That means app releases create Git changes. The release record is visible:
image pushed -> sha-...
overlay changed -> sha-...
Argo syncs -> sha-...
Rollback is also simple: revert the image tag commit or merge a new one pointing at an older SHA.
The app deployment workflow #
The new Mandelbrot Deploy workflow runs only for app delivery concerns:
on:
push:
branches:
- main
paths:
- ".github/workflows/mandelbrot-deploy.yml"
- "apps/mandelbrot/Dockerfile"
- "apps/mandelbrot/.dockerignore"
- "apps/mandelbrot/base/**"
- "scripts/build-push-mandelbrot-image.mjs"
- "scripts/update-mandelbrot-gitops-images.mjs"
- "package.json"
- "package-lock.json"
workflow_dispatch:
It uses a three-cloud matrix:
build-and-push aws
build-and-push gcp
build-and-push azure
Each matrix job authenticates to one cloud with GitHub OIDC, builds the image, pushes it to that cloud registry, and uploads a small metadata file:
{
"cloud": "gcp",
"repository": "us-central1-docker.pkg.dev/trinity-k8s/trinity-dev-gcp-mandelbrot/mandelbrot",
"tags": ["sha-36f1855b6a8139ea26be13dc6616477f30d3b4e1"],
"images": [
"us-central1-docker.pkg.dev/trinity-k8s/trinity-dev-gcp-mandelbrot/mandelbrot:sha-36f1855b6a8139ea26be13dc6616477f30d3b4e1"
]
}
The update-gitops job downloads those metadata files and updates the three Kustomize overlays. Then it renders the overlays with kubectl kustomize before it tries to publish the release change.

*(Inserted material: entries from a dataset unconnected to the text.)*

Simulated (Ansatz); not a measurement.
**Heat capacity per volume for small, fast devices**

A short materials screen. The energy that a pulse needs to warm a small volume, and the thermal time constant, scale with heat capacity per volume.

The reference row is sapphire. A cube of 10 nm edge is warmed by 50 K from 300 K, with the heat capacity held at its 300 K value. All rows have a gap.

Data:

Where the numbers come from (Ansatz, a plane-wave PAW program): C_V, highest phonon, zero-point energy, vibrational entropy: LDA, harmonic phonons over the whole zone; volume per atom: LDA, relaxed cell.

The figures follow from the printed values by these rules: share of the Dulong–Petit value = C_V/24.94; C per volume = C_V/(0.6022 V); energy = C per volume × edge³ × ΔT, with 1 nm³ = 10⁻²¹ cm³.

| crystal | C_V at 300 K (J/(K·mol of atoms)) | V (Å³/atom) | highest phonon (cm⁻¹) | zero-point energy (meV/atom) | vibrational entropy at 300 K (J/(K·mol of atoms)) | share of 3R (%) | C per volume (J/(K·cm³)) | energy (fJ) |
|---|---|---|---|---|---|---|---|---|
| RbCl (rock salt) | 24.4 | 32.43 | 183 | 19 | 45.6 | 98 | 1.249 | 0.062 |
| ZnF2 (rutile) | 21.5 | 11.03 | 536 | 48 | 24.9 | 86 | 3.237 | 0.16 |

At first the workflow pushed the tag commit straight to main. The repository rejected that:
Repository rule violations found for refs/heads/main.
Changes must be made through a pull request.
That is the correct repository rule. The workflow now pushes to a release branch:
mandelbrot/deploy-<sha>
and opens a pull request:
gh pr create \
--base "${GITHUB_REF_NAME}" \
--head "${RELEASE_BRANCH}" \
--title "${RELEASE_TITLE}"
The workflow then enables auto-merge for that PR:
gh pr merge "${pr_number}" \
--squash \
--auto \
--delete-branch
That keeps the repository rule intact: main still changes through a pull request. The difference is that generated image-tag PRs do not need routine human handling. If branch protection requires checks or approval, GitHub waits for those requirements before merging. The repository also has to allow auto-merge for this to work.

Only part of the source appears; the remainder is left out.